Friday 30 January 2015

Time Is On Your Side:Life Is Strange: Episode One Reviewed


So many stories begin with a murder, look at Twin Peaks for example; based around the murder of a seemingly perfect high school girl in a sleepy isolated town. It's an effective point for getting a narrative engine whirring. Life Is Strange, a new game from French developers Dontnod, gets it's plot going by having you stop a murder but with a twist as you've already seen it happen.



Max Caulfield has just returned to the small town that see grew up in from Seattle for a photography course at a prestigious school, and reconnecting with people she'd long lost contact with. It's left her a stranger in a familiar place. On top of that she begins to have vivid dreams about a massive tornado looming over the town and with them, the realisation that she can rewind time.

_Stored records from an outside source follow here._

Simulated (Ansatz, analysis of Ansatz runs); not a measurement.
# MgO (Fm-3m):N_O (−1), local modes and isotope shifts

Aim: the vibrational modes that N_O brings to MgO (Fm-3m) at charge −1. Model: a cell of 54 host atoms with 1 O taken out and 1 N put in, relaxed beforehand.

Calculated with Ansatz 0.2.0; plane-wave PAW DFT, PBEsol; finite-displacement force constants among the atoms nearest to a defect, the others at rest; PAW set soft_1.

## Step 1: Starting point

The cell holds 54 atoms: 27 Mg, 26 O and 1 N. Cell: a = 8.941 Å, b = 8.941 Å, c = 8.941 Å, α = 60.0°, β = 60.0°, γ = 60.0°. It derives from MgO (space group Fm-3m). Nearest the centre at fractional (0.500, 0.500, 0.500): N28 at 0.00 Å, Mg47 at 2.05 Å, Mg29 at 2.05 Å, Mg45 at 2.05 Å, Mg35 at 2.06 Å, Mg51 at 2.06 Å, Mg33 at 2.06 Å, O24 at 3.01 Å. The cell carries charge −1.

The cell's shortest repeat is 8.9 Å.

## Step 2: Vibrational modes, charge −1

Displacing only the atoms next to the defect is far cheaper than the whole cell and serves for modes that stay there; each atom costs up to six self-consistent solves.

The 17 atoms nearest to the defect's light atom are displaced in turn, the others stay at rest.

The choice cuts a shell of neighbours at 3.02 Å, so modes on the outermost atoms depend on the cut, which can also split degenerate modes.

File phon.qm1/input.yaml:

Max's teenage life is already seeming far more complex than my own but Life Is Strange manages to stay grounded and personal. You get glimpses into a lot of character different ideas and agendas within the short chapter and it won't take long till you're picking out favourites and picking sides. The teenage slang comes thick and fast and mostly works though, and i'm in the later half of my twenties so maybe I'm losing my grip on how kids today talk, I don't know if people say things like "sad face" but for the most part it works.





I bring up Twin Peaks because there is more that a passing resemblance to the setting, the small pacific coastal town of Arcadia (and there is at least one obvious reference to David Lynch's show in the game). The game clearly owes a lot to the storytelling of Telltale Games too, you make dialogue choices and actions that split the plot and the game makes these reasonably clear that they will have some future repercussions. What is different is that once you've made your choice you can change your mind, though once the story moves on, usually set by leaving an area, there is no going back.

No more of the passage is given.